Born wealthy, bin Laden died as the face of terrorism

Radicalization began while fighting Soviets

Rick Montgomery McClatchy

The tall, lean, rich man’s son could have spent his life lounging about Saudi Arabia in luxury. Instead, Osama bin Laden chose to kill.

As a young man, he shot at Soviet invaders in Afghanistan. In middle age, he turned his wrath and far-reaching resources against the United States – the superpower he saw as spoiler of his homeland’s sacred cities.

By the time of his death, his was the face of terrorism.

President Barack Obama announced from the White House late Sunday that bin Laden had been killed by a special operation in Pakistan. His body is in the custody of U.S. officials.

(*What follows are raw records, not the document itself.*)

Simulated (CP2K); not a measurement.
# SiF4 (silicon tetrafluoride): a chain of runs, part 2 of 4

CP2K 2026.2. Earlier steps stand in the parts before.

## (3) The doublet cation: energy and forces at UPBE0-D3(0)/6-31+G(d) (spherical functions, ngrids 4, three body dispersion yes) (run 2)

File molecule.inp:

In the mind of the American public, bin Laden was often seen as the person whose sinister creativity resulted in atrocities committed in the name of Islamic fanaticism. In truth, experts said, he served more as idol and motivator to militant Muslims who were convinced that America’s support of Israel and its presence in Saudi Arabia – home to the holy places of Medina and Mecca – demanded bloodshed.

Bin Laden’s charismatic ways, his fortune and his ability to extract money from other wealthy Islamic extremists gave sophistication and firepower to a terrorism campaign that had been lurching from one haphazard car bombing to the next.

Without bin Laden, the terrorist hijackers may well have stayed home to wage their protests, never to imagine unleashing attacks in the United States.

“I was the most optimistic” that destruction and death at the World Trade Center would be massive, he declared with characteristic hubris in a videotape.

Once seen by Washington as a freedom fighter, bin Laden launched the militant organization al-Qaida during the Soviet Union’s invasion of Afghanistan. Over the years, al-Qaida provided training to as many as 11,000 men who passed through its terrorist camps in Afghanistan.

Al-Qaida is now thought to have secret soldiers in four dozen countries.

Federal authorities have implicated bin Laden in some of the bloodiest crimes of the recent past: The 1993 bombing of the World Trade Center. The 1998 bombings of U.S. embassies in Tanzania and Kenya. The 2000 bombing of the USS Cole in Yemen.

As for the Sept. 11, 2001, atrocities, the terrorist leader made clear his satisfaction, if not his responsibility.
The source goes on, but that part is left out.